3 Simulation and Experimental Results

Figure 3-1 and Figure 3-2 show PSpice simulation results with the critical waveforms to verify the operation and performance of the proposed application method. The input and output voltages are 5 V and 3.3 V respectively, and the output current is 1 A for the simulation.

As Figure 3-1 shows, the output voltage of the boost converter is regulated even though there is no independent PWM controller. As V_BOOST.OUT is determined by Equation 4, 8.3 V is calculated in this case. Since V_BOOST.OUT is the input of the TPS62130, it is important to note that the input voltage of the TPS62130 goes up to a certain voltage level based on V_IN and V_OUT conditions.

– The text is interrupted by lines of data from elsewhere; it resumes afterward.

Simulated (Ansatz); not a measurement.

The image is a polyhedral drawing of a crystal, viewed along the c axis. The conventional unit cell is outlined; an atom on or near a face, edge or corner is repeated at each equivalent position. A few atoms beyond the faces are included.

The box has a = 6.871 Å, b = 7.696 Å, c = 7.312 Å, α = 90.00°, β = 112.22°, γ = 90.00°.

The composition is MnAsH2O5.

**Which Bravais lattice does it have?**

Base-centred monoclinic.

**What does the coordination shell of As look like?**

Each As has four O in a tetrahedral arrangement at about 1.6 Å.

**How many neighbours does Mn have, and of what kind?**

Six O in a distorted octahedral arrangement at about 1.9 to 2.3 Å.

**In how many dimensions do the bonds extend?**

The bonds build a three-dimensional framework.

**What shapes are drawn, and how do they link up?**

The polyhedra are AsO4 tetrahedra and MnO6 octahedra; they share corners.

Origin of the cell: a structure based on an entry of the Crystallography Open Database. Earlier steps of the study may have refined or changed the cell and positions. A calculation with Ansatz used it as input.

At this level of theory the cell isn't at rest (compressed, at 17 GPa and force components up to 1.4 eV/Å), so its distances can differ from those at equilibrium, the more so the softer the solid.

Figure 3-2 shows V_IN, V_BOOST.OUT and V_OUT. Though V_IN is falling below 3.3 V, V_BOOST.OUT is still high enough to regulate V_OUT increasing hold-up time, and V_OUT is being regulated until V_BOOST.OUT reaches around 3.3 V, as shown in Figure 3-2.

Figure 3-3 and Figure 3-4 show the related experimental waveforms (V_IN: Ch1 in light blue with 1 V/div, V_OUT: Ch2 in blue with 1 V/div) to see actual hold-up time with 1-A load condition, and the switching frequency is
1.25 MHz for this test. The TPS62130 evaluation module (TPS62130EVM-505) was used for this measurement, and the hold-up time is 2.2 ms in this typical application case.

A prototype schematic shown in Figure 2-2 was built and tested to verify the operation, and Figure 3-4 shows V_IN and V_OUT with the same 1-A load condition. As shown in Figure 3-4, the proposed application method has 7.2 ms hold-up time which is 5 ms longer compared to the typical application case of the TPS62130. Also, V_OUT is still regulated to achieve a steady 3.3 V even though V_IN goes down to around 1 V.